The Company continues to seek joint venture financing for its properties and to
acquire properties with near term revenue generating capability. Management's
efforts to evaluate, identify and/or acquire such revenue generating prospects
and to further develop its exiting properties are ongoing.
RESULTS OF OPERATIONS
Revenues from oil and gas sales increased significantly during the three and six
months ended March 31, 1998. Oil and gas sales were $100,683 for the six months
ended March 31, 1998 and increase of $46,160 or 85%. Oil and gas sales for the
three months ended March 31, 1998 were $45,893 compared to $35,943 an increase
of $9,950 or 28%. The increase was due to the acquisition of additional
producing gas wells in Kansas during the last quarter of 1997, which resulted in
improved production rates for the last six months. Production increases of
approximately 26,000 MCF (68,950 MCF compared to 42,780) for the six months
period were the primary reason for the increase in oil and gas revenues. Prices
were constant at $1.30 per MCF.
Oil and gas operating expenses increased $30,450 (from $25,478 to $55,928) an
increase of 120% due primarily to workover requirements of the newly acquired
Kansas gas wells. Operating costs for the three months ended March 31, 1998 and
1997 were comparable and constant.
Pipeline income, which represents Kansas gas sold by the Company's wholly owned
subsidiary, COG Transmission Corporation, to third party purchasers held fairly
constant for the six months ended March 31, 1998. However, pipeline revenue
declined $15,462 or 39% from $39,809 to $24,347. This decrease was caused by a
decline in the average price of gas sold of $.85 per MCF (from $2.88/MCF to
$2.03/MCF) and a decrease in volumes sold of 15,914 MCF, from 40,261 MCF to
24,347 MCF, a decrease of approximately 40%. This decrease in volume sold was
caused by a modification of the gas purchaser's pipeline, which cut back on the
volumes the Company was able to sell. Management hopes to negotiate a solution
to this problem but there is no assurance that it will be able to do so.

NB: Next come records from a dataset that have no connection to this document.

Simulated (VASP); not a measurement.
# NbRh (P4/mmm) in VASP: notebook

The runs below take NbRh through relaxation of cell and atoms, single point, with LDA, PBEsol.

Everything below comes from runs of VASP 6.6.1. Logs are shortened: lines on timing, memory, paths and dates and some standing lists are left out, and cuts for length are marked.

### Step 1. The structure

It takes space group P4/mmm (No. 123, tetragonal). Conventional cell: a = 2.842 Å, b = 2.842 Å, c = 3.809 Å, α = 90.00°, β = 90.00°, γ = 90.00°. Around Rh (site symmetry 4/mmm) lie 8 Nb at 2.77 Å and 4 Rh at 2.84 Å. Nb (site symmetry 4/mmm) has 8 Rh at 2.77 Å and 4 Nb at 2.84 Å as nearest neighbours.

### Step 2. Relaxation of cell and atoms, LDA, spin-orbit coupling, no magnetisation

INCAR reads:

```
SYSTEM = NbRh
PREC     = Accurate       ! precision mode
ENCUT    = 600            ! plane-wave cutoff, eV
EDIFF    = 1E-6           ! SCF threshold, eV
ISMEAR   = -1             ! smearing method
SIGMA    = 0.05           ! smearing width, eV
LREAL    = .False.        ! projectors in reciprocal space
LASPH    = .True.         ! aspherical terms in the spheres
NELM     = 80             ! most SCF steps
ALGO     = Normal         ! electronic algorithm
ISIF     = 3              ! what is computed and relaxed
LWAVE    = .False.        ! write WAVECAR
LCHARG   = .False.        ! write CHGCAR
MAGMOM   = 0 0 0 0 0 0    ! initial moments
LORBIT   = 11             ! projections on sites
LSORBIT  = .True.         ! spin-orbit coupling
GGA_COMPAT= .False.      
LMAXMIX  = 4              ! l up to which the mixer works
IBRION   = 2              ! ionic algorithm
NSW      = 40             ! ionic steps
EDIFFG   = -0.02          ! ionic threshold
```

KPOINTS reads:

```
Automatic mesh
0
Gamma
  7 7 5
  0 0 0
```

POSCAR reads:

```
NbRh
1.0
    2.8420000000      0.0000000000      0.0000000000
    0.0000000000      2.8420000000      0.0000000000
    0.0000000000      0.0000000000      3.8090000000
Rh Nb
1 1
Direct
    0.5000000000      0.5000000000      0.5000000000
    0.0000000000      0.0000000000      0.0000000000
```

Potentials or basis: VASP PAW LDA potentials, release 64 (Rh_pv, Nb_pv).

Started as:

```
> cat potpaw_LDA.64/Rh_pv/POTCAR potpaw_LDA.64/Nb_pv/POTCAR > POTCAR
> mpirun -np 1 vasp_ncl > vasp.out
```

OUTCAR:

General and administrative expense held fairly constant when comparing the two
six month periods ended March 31, but expenses declined approximately 23% or
11
<PAGE>
Item 2. Financial Statements. (Continued)
MONUMENT RESOURCES, INC. AND SUBSIDIARIES
MANAGEMENT'S DISCUSSION AND ANALYSIS OF
FINANCIAL CONDITION AND RESULTS OF OPERATIONS
(Continued)
$12,578 from $55,550 to $42,972 for the three months ended March 31, 1997 and
March 31, 1998. This decline was caused by recording certain auditing and
accounting fees during the first quarter of 1997 and recording similar expenses
in the second quarter of 1998. Overall general and administrative expense were
comparable for the two periods.
Interest income decreased by $10,093 to $11,776 during the quarter due primarily
to investment bond liquidation used to repurchase the Company's common stock.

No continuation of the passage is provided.